The two questions we get asked most. What is a screw pile? and Why screw piles?
At the surface the answers are simple. A screw pile or helical pier is a steel pile or foundation support that it twisted into the ground like a giant screw. Why you ask? In its essence you probably already know the answer. Why do you use screws instead of nails? Have you ever ripped apart a deck or done demo where someone used screws to build the structure? If you have you would know there are pretty much only two ways to remove the screw. You can turn it out or you can snap it off. Screw Piles are almost impossible to rip out of the ground. We tried to remove one of our smallest deck piles with a 230 Excavator and ended up having to cut the shaft off and burry the twisted remains.
Why would this be important? Here in the north the two most powerful forces we have to overcome are frost heave and snow/wind load. If the 25,000lbs plus of the excavator could not heave the pile then snow, wind or frost would have a similarly difficult time affecting the pile.
So screwpile are crazy strong. So what? Concrete is also extremely strong! Why should I pay for screw piles when i can dig a hole and dump in a couple bags of post haste?

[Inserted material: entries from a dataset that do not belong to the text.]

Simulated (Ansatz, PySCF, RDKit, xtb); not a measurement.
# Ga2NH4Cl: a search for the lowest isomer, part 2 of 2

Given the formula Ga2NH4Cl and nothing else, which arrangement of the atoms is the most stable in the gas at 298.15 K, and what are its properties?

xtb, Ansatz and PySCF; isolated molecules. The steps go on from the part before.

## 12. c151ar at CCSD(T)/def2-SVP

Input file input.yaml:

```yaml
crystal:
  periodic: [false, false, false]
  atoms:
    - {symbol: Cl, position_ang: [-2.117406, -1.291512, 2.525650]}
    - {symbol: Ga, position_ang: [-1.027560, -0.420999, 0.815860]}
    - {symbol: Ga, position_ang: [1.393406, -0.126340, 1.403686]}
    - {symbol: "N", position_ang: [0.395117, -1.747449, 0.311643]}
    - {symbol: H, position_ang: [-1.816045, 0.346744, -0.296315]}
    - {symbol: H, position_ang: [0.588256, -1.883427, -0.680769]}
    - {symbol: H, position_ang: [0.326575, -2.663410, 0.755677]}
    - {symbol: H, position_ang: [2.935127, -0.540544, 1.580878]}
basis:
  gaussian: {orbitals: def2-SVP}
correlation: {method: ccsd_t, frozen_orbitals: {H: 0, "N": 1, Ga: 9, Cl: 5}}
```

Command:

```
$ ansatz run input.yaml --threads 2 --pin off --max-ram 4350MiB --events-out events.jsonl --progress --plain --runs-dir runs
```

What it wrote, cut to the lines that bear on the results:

The answer is there is nothing stopping you. Well except for local building codes, your contractor reputation, your wife who knows how much of a mess you are about to create in her garden. We could probably come up with some more excuses but we aren't in the business of trying to convince you to buy a premium product. We are in the business of providing permanent, fast, clean and crazy strong supports for whatever you are building.
So truly why not concrete? Think about the last time you were on a basketball or tennis court. Or the last time you looked at a chain link fence thats been around a while. Chances are you saw a ring of heaved ground or court around each post. If you don't know what i'm talking about go for a walk in a community that's been around for a couple years and you will see. A screwpile derives its strength 10 feet or more below the ground. We drive the blade or helix well below the maximum frost penetration line so that the ice cannot move the blade. The concrete pile you just made with your post haste most likely is within or above the frost line. This means that every winter as the water crystallized under and around the pile it will lift it up along with the ground. Freezing water has a force greater that 100,000psi on a 12" pile thats over 11 million pounds. Then when the ground warms and dries up it will settle back down leaving the pile behind a little bit more every time. Thats for a post when we are talking about building foundations that force can easily crack and break apart reinforced concrete or buckle steel.
Concrete also has its own list of weaknesses. Its slow, Its messy and it doesn't cure very well in cold conditions. It can easily be compromised with too much or too little water, the wrong mix of ingredients or contamination with surrounding soils or groundwater. The ideal shape of a concrete pile is will a bell or large footing on the end to distribute the weight over a larger area. This requires specialized equipment or excavating the surrounding area to depth. This is very expensive and devastating to the surrounding landscape. If excavated the surrounding soil is now loose and substantially weaker than prior to disturbance. The rough surface around the perimeter of the pile provides a friction point where frost can grip the pile and lift it even if the bottom is at depth. Concrete is also susceptible to cracking due to a variety of reasons. Once concrete is cracked it is virtually unrepairable. Then if your concrete pile is a little too high or low or in slightly the wrong spot there is very little you can do to properly remedy. Then other than the mess created during construction if and when it needs to be removed the process is extremely difficult slow and expensive and causes significant further damage and risk to the surrounding environment and workers.
Now how do we remedy this? Screw piles have every advantage of concrete with none of the disadvantages. They can be installed in a very short period of time with little to no damage to surrounding landscaping. They can be installed rain or shine day or night winter summer or fall. They can be installed in clay, sand, water, gravel, bog, frost you name it. They can be removed and recycled or reused. They can be lifted lowered or moved over. They are not susceptible to cracking, frost heaving, deterioration or contamination. When they are installed our computer records depth and resistance in the form of torque. This data is then used to certify the installed capacity. This allows us to provide a lifetime warranty on all of our piles with very few limitations. With screw piles we can install the foundation for your house one day then deliver your finished home or start framing the next day. There is no curing, drying or waiting. We can provide custom brackets, extensions and stabilizers to meet any load scenario. We provide service with 24 hour lead time in most cases.